Question

Solve the following linear equation.
 $ x - \dfrac{1}{5} = \dfrac{x}{3} + \dfrac{1}{4} $

Answer 1

Hint: To solve the given linear equation, we will remove the variable term from the right-hand side. Usually we put the variable term on the left-hand side and all other (constant) terms on the right-hand side. We will use basic knowledge of mathematical operations like addition, subtraction, multiplication and division.

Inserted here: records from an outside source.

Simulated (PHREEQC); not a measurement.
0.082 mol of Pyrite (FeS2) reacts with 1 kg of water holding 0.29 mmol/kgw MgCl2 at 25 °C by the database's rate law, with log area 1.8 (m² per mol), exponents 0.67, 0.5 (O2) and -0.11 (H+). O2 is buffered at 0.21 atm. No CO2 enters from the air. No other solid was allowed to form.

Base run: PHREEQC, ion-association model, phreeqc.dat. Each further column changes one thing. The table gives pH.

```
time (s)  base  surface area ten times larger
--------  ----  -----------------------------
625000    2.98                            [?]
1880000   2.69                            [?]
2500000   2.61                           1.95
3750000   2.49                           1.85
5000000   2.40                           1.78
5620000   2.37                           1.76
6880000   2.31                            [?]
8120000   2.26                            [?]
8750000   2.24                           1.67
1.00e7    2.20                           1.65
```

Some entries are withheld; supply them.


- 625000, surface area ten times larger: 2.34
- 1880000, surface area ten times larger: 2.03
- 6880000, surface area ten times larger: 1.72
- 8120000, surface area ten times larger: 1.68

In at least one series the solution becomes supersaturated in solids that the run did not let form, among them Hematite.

Complete step-by-step answer:
In this problem, we have a single linear equation in one variable $ x $ . The given equation is $ x - \dfrac{1}{5} = \dfrac{x}{3} + \dfrac{1}{4} \cdots \cdots \left( 1 \right) $ . We have to solve the equation $ \left( 1 \right) $ for $ x $ .
First we will subtract the term $ \dfrac{x}{3} $ from both sides of equation $ \left( 1 \right) $ . Therefore, we get $
  \left( {x - \dfrac{1}{5}} \right) - \dfrac{x}{3} = \left( {\dfrac{x}{3} + \dfrac{1}{4}} \right) - \dfrac{x}{3} \\
   \Rightarrow \left( {x - \dfrac{x}{3}} \right) - \dfrac{1}{5} = \left( {\dfrac{x}{3} - \dfrac{x}{3}} \right) + \dfrac{1}{4} \\
   \Rightarrow \left( {x - \dfrac{x}{3}} \right) - \dfrac{1}{5} = \dfrac{1}{4} \cdots \cdots \left( 2 \right) \\
  $
Let us simplify the LHS of equation $ \left( 2 \right) $ by taking LCM (least common multiple). Therefore, we get $
  \left( {\dfrac{{3x - x}}{3}} \right) - \dfrac{1}{5} = \dfrac{1}{4} \\
   \Rightarrow \dfrac{{2x}}{3} - \dfrac{1}{5} = \dfrac{1}{4} \cdots \cdots \left( 3 \right) \\
  $
Now we will add the term $ \dfrac{1}{5} $ on both sides of equation $ \left( 3 \right) $ . Therefore, we get $
  \left( {\dfrac{{2x}}{3} - \dfrac{1}{5}} \right) + \dfrac{1}{5} = \dfrac{1}{4} + \dfrac{1}{5} \\
   \Rightarrow \dfrac{{2x}}{3} = \dfrac{1}{4} + \dfrac{1}{5} \cdots \cdots \left( 4 \right) \\
  $
Let us simplify the RHS of equation $ \left( 4 \right) $ by taking LCM (least common multiple). Therefore, we get $
  \dfrac{{2x}}{3} = \dfrac{{5 + 4}}{{20}} \\
   \Rightarrow \dfrac{{2x}}{3} = \dfrac{9}{{20}} \cdots \cdots \left( 5 \right) \\
  $
Now we will multiply by the term $ \dfrac{3}{2} $ on both sides of equation $ \left( 5 \right) $ . Therefore, we get $
  \dfrac{{2x}}{3} \times \dfrac{3}{2} = \dfrac{9}{{20}} \times \dfrac{3}{2} \\
   \Rightarrow x = \dfrac{{27}}{{40}} \\
  $
Therefore, we can say that $ x = \dfrac{{27}}{{40}} $ is the solution of the given equation.

Note: In this type of problem, we can verify the answer by putting the value of $ x $ in the given equation. Let us put $ x = \dfrac{{27}}{{40}} $ on the LHS of the given equation. Therefore, we get LHS $ = \dfrac{{27}}{{40}} - \dfrac{1}{5} = \dfrac{{19}}{{40}} $ . Now we will put $ x = \dfrac{{27}}{{40}} $ on the RHS of the given equation. Therefore, we get RHS $ = \dfrac{{\dfrac{{27}}{{40}}}}{3} + \dfrac{1}{4} = \dfrac{9}{{40}} + \dfrac{1}{4} = \dfrac{{9 + 10}}{{40}} = \dfrac{{19}}{{40}} $ . Hence, the answer is verified. The general form of the linear equation in one variable $ x $ is given by $ ax + b = 0 $ where $ a $ and $ b $ are real numbers. The power of variable $ x $ is $ 1 $ . So, it is called a linear equation. A linear equation in one variable has exactly one solution.